Extract critical points of a polynomial model object in R?

Question

I am trying to solve for the inflection points of a cubic polynomial function which has been fitted to data, i.e. values of x where the first derivative is zero.

I also need a way to find the values of y at the critical points of x.

It is easy enough to fit the model using lm() and to view the model quality with summary(). And I can plot the function easily enough by adding predictions and using geom_line().

There must be a package or a base R function dedicated to this problem. Can anyone suggest a method?

Below is a reprex to depict the problem. Needless to say, the arrows are drawn only to illustrate the question; they are not mapped to the true inflection points or I would not be asking this question...

library(tidyverse)
library(modelr)

set.seed(0)
#generate random data and plot the values
df <- tibble(x= sample(x= c(-100:200), size= 50),
             y= -0.5*(x^3) + 50*(x^2) + 7*(x)  + rnorm(n=50, mean=10000, sd=50000) )

df %>% ggplot(aes(x, y)) +
  geom_point()

# fit a model to the data
cubic_poly_model <- lm(data= df, formula = y~poly(x, 3))

# plot the fitted model
df %>%
  add_predictions(model = cubic_poly_model) %>%
  ggplot(aes(x, y))+
  geom_point(alpha=1/3)+
  geom_line(aes(x, y=pred))+
  annotate('text', label= 'critical point A', x=-50, y=-250000)+
  geom_segment(x=-50, xend=-10, y=-200000, yend=-5000, arrow = arrow(length=unit(3, 'mm'), type = 'closed'))+
  annotate('text', label= 'critical point B', x=140, y=400000)+
  geom_segment(x=110, xend=90, y=300000, yend=100000, arrow = arrow(length=unit(3, 'mm'), type = 'closed'))

# But how can I get the critical values of x and the y values they produce?
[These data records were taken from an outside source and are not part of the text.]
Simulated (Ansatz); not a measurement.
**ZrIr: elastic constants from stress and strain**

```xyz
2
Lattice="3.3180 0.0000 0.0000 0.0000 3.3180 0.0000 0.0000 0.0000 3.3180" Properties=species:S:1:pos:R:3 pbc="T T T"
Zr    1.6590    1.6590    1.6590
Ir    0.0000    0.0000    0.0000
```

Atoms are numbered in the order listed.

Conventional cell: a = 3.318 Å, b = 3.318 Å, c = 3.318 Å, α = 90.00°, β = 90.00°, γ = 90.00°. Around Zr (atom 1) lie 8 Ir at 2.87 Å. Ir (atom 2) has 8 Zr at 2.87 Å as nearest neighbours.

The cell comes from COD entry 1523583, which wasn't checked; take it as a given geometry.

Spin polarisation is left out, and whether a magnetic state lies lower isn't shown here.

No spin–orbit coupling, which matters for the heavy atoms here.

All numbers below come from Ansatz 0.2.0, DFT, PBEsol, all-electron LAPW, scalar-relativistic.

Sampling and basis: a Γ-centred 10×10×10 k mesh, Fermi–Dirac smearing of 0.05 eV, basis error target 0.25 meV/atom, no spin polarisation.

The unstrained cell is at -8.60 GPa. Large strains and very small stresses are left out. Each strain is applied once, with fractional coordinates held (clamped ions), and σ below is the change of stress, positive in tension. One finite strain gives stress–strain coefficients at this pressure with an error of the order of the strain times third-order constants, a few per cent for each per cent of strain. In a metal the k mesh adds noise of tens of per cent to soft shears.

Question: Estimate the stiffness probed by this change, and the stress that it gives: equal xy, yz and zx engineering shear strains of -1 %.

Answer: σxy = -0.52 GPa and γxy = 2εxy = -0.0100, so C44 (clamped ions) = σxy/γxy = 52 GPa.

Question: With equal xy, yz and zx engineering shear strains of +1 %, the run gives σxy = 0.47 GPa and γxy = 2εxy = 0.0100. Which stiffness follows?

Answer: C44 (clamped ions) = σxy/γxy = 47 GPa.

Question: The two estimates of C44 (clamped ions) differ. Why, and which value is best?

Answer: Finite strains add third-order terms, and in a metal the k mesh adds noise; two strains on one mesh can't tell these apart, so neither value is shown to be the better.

^{Created on 2020-09-03 by the reprex package (v0.3.0)}

Answer 1

I devised a solution using the mosaic package . The makeFun() function allows a model object to be converted to a function. You can then use base R optimize()to find the max or min value of that function over a specified interval (in this case, the range of x values). Specify the "maximum" argument in optimize() to state whether you want the local maximum or local minimum.

See code below:

library(magrittr) 
 set.seed(0)

    #generate random data and plot the values
  
  df <- tibble::tibble(x= sample(x= c(-100:200), size= 50),
               y= -0.5*(x^3) + 50*(x^2) + 7*(x)  + rnorm(n=50, mean=10000, sd=50000) )
  
  
  
  cubic_poly_model <- lm(data= df, formula = y~poly(x, 3))
  
  crit_values <- cubic_poly_model %>% 
    mosaic::makeFun() %>% 
    optimize(interval = c(min(df$x), max(df$x)), maximum = TRUE) 
  
  funct_crit_x <- crit_values[['maximum']][[1]]
  funct_max <- crit_values[['objective']]
  
  funct_crit_x
  funct_max